Like a lot of people, when Microsoft's latest browser was released, I installed it right away. In fact, I installed it on about half a dozen machines. As the days have turned into weeks (soon to be months) since Microsoft released Internet Explorer 7, what has become clear to me and many others is that some Web sites and many Web applications just aren't ready for this new version of the browser. On my computers, that has meant a return to IE6, until the Web and Web-based applications catch up with IE7.
I've received reports from many readers about compatibility problems between IE7 and, especially, Web-based ASP products and proprietary or customized enterprise apps. It's been a five-year run for IE6, and the Web developers who serve the business world appear to have moved in for the long haul.
My best advice at this point is to stick with IE6 for a while if you're a confirmed IE user, or switch at least temporarily to Firefox 2 or Opera 9. If you've made the switch to IE7 and don't want to go back (and I can't blame you -- I prefer IE7 too), the compatibility issues emphasize a key drawback of the new browser you should think through. By upgrading to IE7, you've lost a key safety net that Windows-based Firefox and Opera fans enjoy: They can always fire up IE6 when they hit a site or attempt to run a Web-based app that doesn't react well to their browser. But if you're using IE7, you're stuck.

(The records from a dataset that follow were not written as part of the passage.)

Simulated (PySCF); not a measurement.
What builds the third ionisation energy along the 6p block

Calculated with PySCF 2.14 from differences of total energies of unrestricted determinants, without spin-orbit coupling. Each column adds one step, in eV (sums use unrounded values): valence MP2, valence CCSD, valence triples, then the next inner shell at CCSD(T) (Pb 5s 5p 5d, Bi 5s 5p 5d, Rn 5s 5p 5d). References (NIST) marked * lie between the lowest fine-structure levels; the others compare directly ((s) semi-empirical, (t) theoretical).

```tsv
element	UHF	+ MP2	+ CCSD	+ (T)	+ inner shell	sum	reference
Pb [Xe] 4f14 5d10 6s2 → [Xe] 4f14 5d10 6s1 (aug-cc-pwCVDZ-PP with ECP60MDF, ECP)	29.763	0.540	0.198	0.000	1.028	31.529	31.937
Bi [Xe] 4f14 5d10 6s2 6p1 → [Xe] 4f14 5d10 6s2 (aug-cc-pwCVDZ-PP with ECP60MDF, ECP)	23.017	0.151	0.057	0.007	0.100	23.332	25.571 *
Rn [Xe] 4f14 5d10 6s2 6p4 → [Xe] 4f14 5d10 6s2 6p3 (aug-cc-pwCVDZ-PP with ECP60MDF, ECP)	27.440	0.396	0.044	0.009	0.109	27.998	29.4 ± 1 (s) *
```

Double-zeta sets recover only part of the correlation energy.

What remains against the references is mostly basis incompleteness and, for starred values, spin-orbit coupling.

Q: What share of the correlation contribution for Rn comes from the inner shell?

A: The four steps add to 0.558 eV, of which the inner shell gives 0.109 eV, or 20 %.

I talked to Gary Schare, Microsoft's director of IE product management, about this issue. Microsoft has an answer that lets you keep IE6 at your beck and call while you run IE7. I've tested it, and it works fine.
Microsoft made its desktop virtualization tool, Virtual PC 2004 SP1, free for download earlier this year. It's not my favorite virtualization tool, but it works fine.
The key part of the equation is a virtual machine appliance supplied by the IE7 team that consists of Windows XP Service Pack 2 with IE6. It's a 495.8MB download that will work until April 1, 2007. Schare says the IE7 team hopes to renew the program with a new virtual image. There's no charge at all for the use of Windows XP, by the way. This is a pretty good deal.